I'm interested in running Linux in multi-boot with Windows, but I would like to make sure, that there is no access between OS's.
If you ever multibooted Windows with a previous version, you will know, that NTFS directories are open in the other os and vice versa. This is unsecure in my opinion.
Now I know Linux uses ext4 or some other filesystem similar to it, but I understand there are facilities for FAT and NTFS.
How can I be completely sure, that I don't have access to Windows from Linux partitions and from Linux to Windows partitions.
As you know, all or most OS's run maintenance tasks. Sometimes this involves placing logs in the filesystems accessed. Or windows indexing might index files or drives and etc. I also want to make sure nothing like that happens.
I'm pretty good with configurations but no expert.
What additional steps do I take after an installation to make sure I have properly isolated the OS's from themselves, for security and best practices.

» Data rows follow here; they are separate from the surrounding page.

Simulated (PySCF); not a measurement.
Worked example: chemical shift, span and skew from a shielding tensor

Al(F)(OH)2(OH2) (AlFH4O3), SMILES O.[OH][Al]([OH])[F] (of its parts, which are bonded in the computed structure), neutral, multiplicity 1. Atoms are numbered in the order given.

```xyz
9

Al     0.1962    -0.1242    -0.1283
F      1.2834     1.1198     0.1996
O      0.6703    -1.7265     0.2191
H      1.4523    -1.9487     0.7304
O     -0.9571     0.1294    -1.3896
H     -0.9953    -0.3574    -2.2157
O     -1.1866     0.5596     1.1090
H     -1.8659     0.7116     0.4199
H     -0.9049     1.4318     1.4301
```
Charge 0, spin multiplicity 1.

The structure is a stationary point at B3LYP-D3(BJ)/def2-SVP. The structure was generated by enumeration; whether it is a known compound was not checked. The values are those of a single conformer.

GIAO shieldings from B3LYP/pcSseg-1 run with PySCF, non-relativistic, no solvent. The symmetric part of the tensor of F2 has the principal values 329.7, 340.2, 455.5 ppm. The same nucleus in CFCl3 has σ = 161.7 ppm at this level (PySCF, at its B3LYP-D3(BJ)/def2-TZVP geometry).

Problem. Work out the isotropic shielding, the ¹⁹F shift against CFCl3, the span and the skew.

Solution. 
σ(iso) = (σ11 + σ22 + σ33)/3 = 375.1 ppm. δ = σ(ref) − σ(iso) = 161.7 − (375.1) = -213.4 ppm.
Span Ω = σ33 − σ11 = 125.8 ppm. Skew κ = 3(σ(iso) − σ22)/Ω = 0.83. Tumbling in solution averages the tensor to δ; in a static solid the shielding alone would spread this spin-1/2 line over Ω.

Linux can read ntfs partitions provided that this is activated in the kernel. It cannot write to them without the ntfs-3g package. So if you don't install this, your ntfs disks can't be corrupted by Linux. If you blacklist the ntfs module so that your kernel can't load it, your Windows partitions can't be read either.
Windows used to be incapable of reading any native Linux filesystem, but I don't know if this is the case for recent versions.
I'm not aware of any windows version which is capable by default of reading a Linux partition much less writing to it. There is or was third party software that was supposed to be able to do this. Have you tried booting your windows and accessing Linux partition from it?
If you decide to upgrade to windows 10, it will rewrite your partition table and will probably not include the Linux partition.
You could consider full drive encryption on both sides (although it would be less important for the Linux side since, as others have commented, Windows doesn't readily read ext filesystems anyway). That way, both sides will be able to recognise the other as existing as partitions, but be unable to access any of the partition data without the encryption password.